LA CRESCENTA : Snake Sightings Prompt Warnings
Two snakes--one a rattler--were spotted Friday morning on a La Canada Flintridge sidewalk curb, prompting La Crescenta sheriff’s officials to warn foothill residents that such sightings could increase this summer.
“Because of the recent rains, there’s just going to be a lot more hatches (of snakes),” said Deputy Risa Manriquez of the sheriff’s station in La Crescenta.
“We’re just starting the beginning of summer,” Manriquez said. “This weekend we should get quite a few calls.”
No one was bitten at the time of the 8:25 a.m. sighting in the 5400 block of Ocean View Boulevard, 150 yards from the closest home. The garden snake and year-old 8-inch baby rattler were thrown back into brush in a flood-control area, away from homes, officials said.
“It (the rattler) wasn’t moving until we tried to scoop it up” with a shovel, said Kobey Horn of La Canada. Horn was walking his Labrador retriever when a motorist told him about the snakes near him.

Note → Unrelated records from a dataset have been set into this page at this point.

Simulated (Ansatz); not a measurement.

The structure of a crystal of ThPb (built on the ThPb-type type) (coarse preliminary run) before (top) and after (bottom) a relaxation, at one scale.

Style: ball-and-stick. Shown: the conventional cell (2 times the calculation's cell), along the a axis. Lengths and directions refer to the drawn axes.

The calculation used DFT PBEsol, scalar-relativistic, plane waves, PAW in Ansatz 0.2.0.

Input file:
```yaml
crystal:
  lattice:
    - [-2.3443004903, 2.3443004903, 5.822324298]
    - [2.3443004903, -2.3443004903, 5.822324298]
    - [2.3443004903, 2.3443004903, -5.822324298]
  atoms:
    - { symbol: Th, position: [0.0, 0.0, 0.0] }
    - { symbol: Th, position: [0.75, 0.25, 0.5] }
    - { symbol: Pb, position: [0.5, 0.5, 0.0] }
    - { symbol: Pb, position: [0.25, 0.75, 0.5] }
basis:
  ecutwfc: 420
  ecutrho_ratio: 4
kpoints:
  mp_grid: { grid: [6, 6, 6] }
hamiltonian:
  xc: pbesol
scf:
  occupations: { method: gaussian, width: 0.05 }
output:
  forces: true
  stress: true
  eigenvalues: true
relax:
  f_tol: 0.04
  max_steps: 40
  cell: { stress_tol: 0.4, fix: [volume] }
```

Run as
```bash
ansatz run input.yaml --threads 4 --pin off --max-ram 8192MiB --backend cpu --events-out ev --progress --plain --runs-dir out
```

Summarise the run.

“I couldn’t hear the rattle--it was a very small snake.”
Manriquez said rattlers and gopher snakes are among four common serpents that live near the foothill communities in the San Fernando Valley, including La Crescenta, Montrose, parts of the Angeles National Forest and Lopez, Kagel, Little Tujunga and Big Tujunga canyons. The other two are the common king and mountain king snakes.
Only the rattlesnake, with its deadly venom, is considered dangerous, she said.
So far this year, deputies have responded to about 12 snake calls--twice as many as during the same period last year, Manriquez said. And during the summer, deputies receive an average of three calls a week.
“Most of the calls are genuine rattlesnake calls,” she said.